TedTalk: Media Mogul

by Hannah Smith and Lauren Silverman

Percival Everett’s I Am Not Sidney Poitier is a novel characterized by the media, if not for a presence of media within the novel, then for the borrowing of people and names that all relate, in some form or another to the field of television media and entertainment. This is most prominent in the character of Ted Turner, who shares the accomplishment of his namesake from reality in his owning and founding of multiple news and television networks, including CNN and TBS, and is categorized as a ‘Media Mogul’ by many, such as Everett himself.  This is coupled by the sprinkling of comments made by various characters that speak against the growth of the media nation that America has slowly become. 

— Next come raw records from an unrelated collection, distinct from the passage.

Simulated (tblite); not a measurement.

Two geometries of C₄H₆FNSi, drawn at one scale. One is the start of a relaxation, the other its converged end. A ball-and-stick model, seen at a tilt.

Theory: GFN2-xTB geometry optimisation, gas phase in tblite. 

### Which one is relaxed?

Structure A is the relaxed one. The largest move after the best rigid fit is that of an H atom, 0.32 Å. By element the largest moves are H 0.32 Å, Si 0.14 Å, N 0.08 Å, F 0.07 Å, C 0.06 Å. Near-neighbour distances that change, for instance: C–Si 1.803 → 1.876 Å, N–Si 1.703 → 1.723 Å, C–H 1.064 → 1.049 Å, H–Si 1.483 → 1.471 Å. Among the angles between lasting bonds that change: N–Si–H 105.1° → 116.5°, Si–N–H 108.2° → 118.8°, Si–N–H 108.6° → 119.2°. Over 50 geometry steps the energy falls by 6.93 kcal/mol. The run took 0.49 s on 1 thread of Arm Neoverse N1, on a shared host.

Working as the backbone of the novel’s media commentary is the character version of Ted Turner, media mogul. Throughout Everett’s work, Turner speaks in what can only be described as a stream of consciousness, moving fluidly from topics he discusses with Not Sidney, and musing of his own that often contain more significance than he intended. Often, Ted talks about the media industry and the things he plans for his own networks as if he could do anything at all without consequence to his viewers. 

At one point, he sits with Not Sidney in a common area between their sections of Turner’s mansion and he rants about the myriad of terrible shows on television, saying that “you can’t show the news and The Three Stooges all the time …And aw hell son, who can afford to make brand-new crappy shows, and who wants to? Especially with so many crappy shows just sitting in cans waiting to be aired again?” In this quote alone, Turner begins by grouping the news with The Three Stooges, the source that people look towards for the important events occurring in their country, with one of the classic comedy troupes of the mid-twentieth century. To Turner, there was nothing distinguishing one of those as more sober than the other, only two forms of entertainment. 

While she was alive, Not Sidney’s mother declares to him that  “it won’t be enough to report it, news will have to be made… That’s where we’ve gone, everything in this country is entertainment.” Ted, the owner of these networks, the dictator of what can pass through to viewers, proved Not Sidney’s mother correct in his acceptance of the presentation of the news as just another “crappy show” that audiences to tune into. 

Not’s mother disapproved of the news, and yet, for no given explanation, she invests her savings into the ideas of Ted Turner, media mogul. This may tie into a possible explanation for why Everett chose to call him “Not Sidney Poitier.” Sidney Poitier, throughout his career was distinguished in the eyes of the entertainment industry, and though Not Sidney’s mother never gave the impression that she had heard of the actor before, it is likely that she knew the name from the extent that he appeared on television. The significance then, of calling him Not Sidney Poitier may have been used as the intentional separation of the protagonist from the grip of the media. Ironically, it is his mother’s investments that place him on the path to involve himself in the industry that his mother loathed and warned him away from.

If it wasn’t for his mother, Not Sidney would have never been taken in by Ted Turner, media mogul. Subsequently, if it wasn’t for him living with Ted Turner, media mogul, Not Sidney would have never been introduced to Podgy Patel, who suggested buying a television network to Not Sidney, who cared so little about where his money was going, so long as he was spending some that he accepted the idea willingly. And so, Not Sidney Poitier became the head of a television network, similar to Ted Turner, media mogul, without the least desire to involve himself in the decisions of what to air, instead entrusting that to Podgy, who is implied to have changed the target audience of the network to suit his culture. 

Besides their living situation, the one common thread between Not Sidney, and Ted Turner, media mogul, is their extraordinary affluence. Not Sidney’s mother is described by him as “the kind of grass-roots, if not proletarian, person he [Ted] wanted to imagine his media world touching, however tangentially, on his way to great and obscene wealth.” Both men purchased networks as simply another thing to do with their money, and neither one seems to care if the shows airing on their networks had any value to society. Ted Turner, as a media mogul, cared only that his wallet was expanding, while Not Sidney cared only that he was spending money, and never cared whether it led him to greater wealth, or less. 

While young, Not Sidney’s tutor, Betty, once said that “‘The mass media and the oil, they’re the movers, the facilitators. Politicians are just tools used to make us think we have some choice and a little power.’” She groups together the oil and media industries for their reputations as existing in the country’s highest economic class. Like Sidney’s mother, Betty is against the media, viewing media moguls such as Ted Turner as if anyone with the power to shape the thoughts of others, or the progress of the nation as having the obligation to do the moral thing.